Published:
Author: Stephen Eisenberg
A photo of geothermal plants in Hell’s Gate National Park, Kenya
Geothermal plants in Hell’s Gate National Park, Kenya

A new study by researchers at Johns Hopkins University’s Renewable Energy and Equity Worldwide Laboratory (RENEW), together with collaborators with partners in Kenya found that green hydrogen in Kenya may be most valuable when integrated with the national power grid rather than developed solely through standalone renewable projects.

Green hydrogen is made by splitting water into hydrogen and oxygen using renewable electricity—typically wind or solar—via electrolysis. Because its production emits no carbon dioxide, it is widely regarded as a key tool in combatting climate change.

“New industries like green hydrogen are often treated as either a guaranteed breakthrough or prohibitively expensive,” said Xi Xi, a PhD student in civil and systems engineering and the study’s lead author. “The real question is whether green hydrogen is produced in a way that supports broader development goals.”

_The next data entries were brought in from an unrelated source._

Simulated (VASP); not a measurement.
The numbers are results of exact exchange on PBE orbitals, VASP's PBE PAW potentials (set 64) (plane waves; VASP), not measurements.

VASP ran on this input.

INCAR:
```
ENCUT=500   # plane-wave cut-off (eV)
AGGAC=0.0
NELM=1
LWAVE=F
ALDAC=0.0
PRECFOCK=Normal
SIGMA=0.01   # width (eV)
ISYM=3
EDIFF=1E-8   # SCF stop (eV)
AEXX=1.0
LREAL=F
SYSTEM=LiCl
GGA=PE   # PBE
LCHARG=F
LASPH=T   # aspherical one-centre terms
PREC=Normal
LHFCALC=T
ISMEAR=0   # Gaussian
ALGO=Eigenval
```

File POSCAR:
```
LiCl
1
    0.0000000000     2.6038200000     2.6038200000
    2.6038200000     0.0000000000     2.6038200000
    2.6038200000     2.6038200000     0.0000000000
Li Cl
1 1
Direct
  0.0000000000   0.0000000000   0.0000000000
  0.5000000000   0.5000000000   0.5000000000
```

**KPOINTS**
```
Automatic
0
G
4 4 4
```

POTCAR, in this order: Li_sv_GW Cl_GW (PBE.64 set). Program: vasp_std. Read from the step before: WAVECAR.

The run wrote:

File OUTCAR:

The paper—published in Environmental Science & Technology and titled “Reducing Power System Costs in LMICs through Grid-Connected Green Hydrogen: Evidence from Kenya,”—shows that grid-connected electrolyzers can be at least as affordable as standalone hydrogen plants, but have the added benefit of lowering overall electricity system costs. In other words, green hydrogen may be more valuable than commonly assumed when it is designed not only as a new industrial product, but also as a flexible part of the power system.

Xi Xi (L); Boniface Kinyanjui (Top-R); Dan Kammen (Bottom-R)

The study was prompted in part by Kenya’s domestically focused hydrogen strategy, which contrasts with many projects elsewhere in Africa that have been criticized for prioritizing exports to Europe. By emphasizing local industry, Kenya offers a compelling case for how green hydrogen can support national development goals rather than external demand.

To date, much of Kenya’s policy discussion has focused on hydrogen as a standalone industrial product made by dedicated renewable generation. The RENEW Lab’s study points to a broader opportunity: when hydrogen production is connected to the grid and operated flexibly, it can help absorb surplus renewable electricity, improve system efficiency, and support lower-cost power across the economy.

“In Kenya, we found that the value of hydrogen as a flexible load has been seriously underestimated,” Xi said. “When electrolyzers are connected to the grid, they can be at least as affordable as standalone projects while also helping reduce electricity costs across the system.”

Using a county-level, multi-nodal power system model with a customized electrolyzer module, the researchers examined how hydrogen production affects electricity costs, grid flexibility, and renewable energy deployment under a range of scenarios. They also tested different cost assumptions, reflecting the early-stage nature of electrolyzer technology.

“The findings demonstrate the potential of green hydrogen in optimizing operation and utilization of the Kenyan power grid when supported by the co-benefits derived from production of fertilizer and other derivatives that contribute to the country’s economic growth,” said Boniface Kinyanjui, Acting Director of Electricity and Renewable Energy at Kenya’s Energy and Petroleum Regulatory Authority (EPRA) and a co-author of the study.

Daniel Kammen, the Bloomberg Distinguished Professor of Energy and Climate Justice and the director of RENEW who was a co-author of the study, believes Kenya will not realize the full benefits of integrating green hydrogen into its grid until there is a greater global commitment to the technology.

“The domestic need for hydrogen in Kenya could be useful, but it is unlikely enough to warrant a major investment unless the global green hydrogen market makes exports profitable,” said Kammen, who is also a core researcher with the Ralph O’Connor Sustainable Energy Institute. “Our findings show that wind and geothermal powered manufacturing in Kenya can clearly drive continued economic growth in East Africa. When integrated effectively, hydrogen can be part of that strategy.”